Chahal said he’s been asking for this tax change for years and called the existing $500 cap for larger businesses a joke. He said city data shows if the measure passes, about 95% of local businesses will not pay more than $1,365, and 64% will pay less than $100.
“We are providing a lot of benefits to our businesses, and this is a collective approach to how we can help each other,” he said.
The proposal sets up Santa Clara to bring in millions from the city’s largest employers. The current model—which charges $15 to $500 based on the industry and number of employees—brings in about $900,000 annually, or 0.4% of the general fund’s revenue. The new model would generate approximately $9 million annually, or 10 times current levels.
Under the existing tax structure, tech giants based in Santa Clara like Intel, Advanced Micro Devices and Nvidia are capped at $500 in annual taxes if they have 100 to 400 employees. The measure would ask voters to change those caps from $15 to $135 per employee, with larger businesses paying more. If the initiative passes, the only way to reverse the decision would be through another ballot measure.
“(The new tax) will harm Santa Clara businesses, large and small,” Mayor Lisa Gillmor said, noting she was not in favor of raising taxes. “We’re going to put ourselves at a competitive disadvantage with other cities surrounding us.”
If approved, the ballot measure would be among the first being considered in Santa Clara County, alongside Mountain View and Palo Alto, which already capitalize on taxing their largest employers like Google.
Opposed to the changes
The revised license tax was first brought to the City Council last June and officials discussed different ways to modernize it in October. City polls conducted in January of this year found 64% of those polled supported a new business tax when they learned about the inequities of the current tax structure and how it favors corporations.

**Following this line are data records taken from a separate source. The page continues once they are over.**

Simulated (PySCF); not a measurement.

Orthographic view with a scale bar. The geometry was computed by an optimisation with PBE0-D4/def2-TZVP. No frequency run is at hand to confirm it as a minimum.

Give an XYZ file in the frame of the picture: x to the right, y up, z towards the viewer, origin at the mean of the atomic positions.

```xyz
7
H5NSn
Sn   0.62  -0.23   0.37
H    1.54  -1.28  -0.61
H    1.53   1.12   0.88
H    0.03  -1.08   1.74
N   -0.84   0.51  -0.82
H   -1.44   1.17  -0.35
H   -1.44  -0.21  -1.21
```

The deadline to qualify for the November ballot measure is mid-August.
The Silicon Valley Central Chamber of Commerce opposes a headcount tax which targets the largest locally-based companies, its leaders said in June.
President and CEO Christian Malesic told San José Spotlight the chamber would rally against the headcount proposal because such increased tax costs could chase away companies that bring much-needed jobs to the city. He said the chamber presented city officials with alternatives to address the budget deficit in April and May, such as a smaller tax increase that no more than doubles the current amount of revenue. He also said the chamber would support capping the total tax an employer would pay, or keeping annual tax rate increases capped at 5%.
Malesic spoke at the meeting and said the proposed business license tax will turn Santa Clara into “the least business friendly city in the valley.”
Finance Director Kenn Lee and Assistant City Manager Cynthia Bojorquez said they have incorporated suggestions from the chamber into their new proposal, with Lee calling it “a balanced approach.” Bojorquez said this proposal considers the needs of small and large businesses.
According to a new city report, residents surveyed said this modernized tax is “desirable for Santa Clara or is moderately or minimally acceptable” during listening sessions.
Pete Constant, a public policy professor at William Jessup University, said his department reviewed the proposed business license tax for the chamber.
“The report that you received from staff really didn’t provide information on how businesses in other cities have responded to the employee tax increases,” Constant said, noting any increase in taxes generally raises prices for residents who buy products from businesses, worsening costs in an ongoing inflation crisis. “The unintended consequence of that is less spending in your city.”